The undersigned Registrant hereby undertakes:

     (a) (1) To file, during any period in which offers or sales are being made,
a post-effective amendment to this registration statement:

     (iii) To include any material information with respect to the plan of
     distribution not previously disclosed in the registration statement or any
     material change to such information in the registration statement;

          (2) That, for the purpose of determining any liability under the
     Securities Act of 1933, each such post-effective amendment shall be deemed
     to be a new registration statement relating to the securities offered
     therein, and the offering of such securities at that time shall be deemed
     to be the initial bona fide offering thereof.

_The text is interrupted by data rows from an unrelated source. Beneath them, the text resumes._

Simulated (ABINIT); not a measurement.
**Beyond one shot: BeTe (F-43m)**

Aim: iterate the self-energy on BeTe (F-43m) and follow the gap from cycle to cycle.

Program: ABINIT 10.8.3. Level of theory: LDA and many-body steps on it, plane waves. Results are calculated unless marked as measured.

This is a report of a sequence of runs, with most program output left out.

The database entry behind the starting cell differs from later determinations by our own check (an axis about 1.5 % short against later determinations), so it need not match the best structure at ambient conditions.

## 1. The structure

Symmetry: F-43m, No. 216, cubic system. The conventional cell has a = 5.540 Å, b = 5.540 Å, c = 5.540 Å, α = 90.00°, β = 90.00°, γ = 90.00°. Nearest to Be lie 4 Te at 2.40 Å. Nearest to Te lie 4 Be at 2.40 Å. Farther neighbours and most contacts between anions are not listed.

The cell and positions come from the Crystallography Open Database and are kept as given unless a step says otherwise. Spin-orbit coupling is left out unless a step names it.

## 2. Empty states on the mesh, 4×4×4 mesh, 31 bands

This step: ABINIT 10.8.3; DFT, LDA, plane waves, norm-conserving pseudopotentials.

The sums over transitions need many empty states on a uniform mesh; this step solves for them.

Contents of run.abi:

          (3) To remove from registration by means of a post-effective amendment
     any of the securities being registered which remain unsold at the
     termination of the offering.

     (b) That, for purposes of determining any liability under the Securities
Act of 1933, each filing of the Registrant's annual report pursuant to section
13(a) or section 15(d) of the Securities Exchange Act of 1934 (and, where
applicable, each filing of an employee benefit plan's annual report pursuant to
section 15(d) of the Securities Exchange Act of 1934) that is incorporated by
reference in the registration statement shall be deemed to be a new registration
statement relating to the securities offered therein, and the offering of such
securities at that time shall be deemed to be the initial bona fide offering
thereof.

     (c) To deliver or cause to be delivered with the prospectus, to each person
to whom the prospectus is sent or given, the latest annual report to security
holders that is incorporated by reference in the prospectus and furnished
pursuant to and meeting the requirements of Rule 14a-3 or Rule 14c-3 under the
Securities Exchange Act of 1934; and, where interim financial information
required to be presented by Article 3 of Regulation S-X are not set forth in the
prospectus, to deliver, or cause to be delivered to each person to whom the
prospectus is sent or given, the latest quarterly report that is specifically
incorporated by reference in the prospectus to provide such interim financial
information

     (d) That insofar as indemnification for liabilities arising under the
Securities Act of 1933 may be permitted to directors, officers and controlling
persons of the Registrant pursuant to the foregoing provisions, or otherwise,
the Registrant has been advised that in the opinion of the Securities and
Exchange Commission such indemnification is against public policy as expressed
in the Act and is, therefore, unenforceable. In the event that a claim for
indemnification against such liabilities (other than the payment by the
Registrant of expenses incurred or paid by a director, officer or controlling
person of the Registrant in the successful defense of any action, suit or
proceeding) is asserted by such director, officer or controlling person in
connection with the securities being registered, the Registrant will, unless in
the opinion of its counsel the matter has been settled by controlling precedent,
submit to a court of appropriate jurisdiction the question whether such
indemnification by it is against public policy as expressed in the Act and will
be governed by the final adjudication of such issue.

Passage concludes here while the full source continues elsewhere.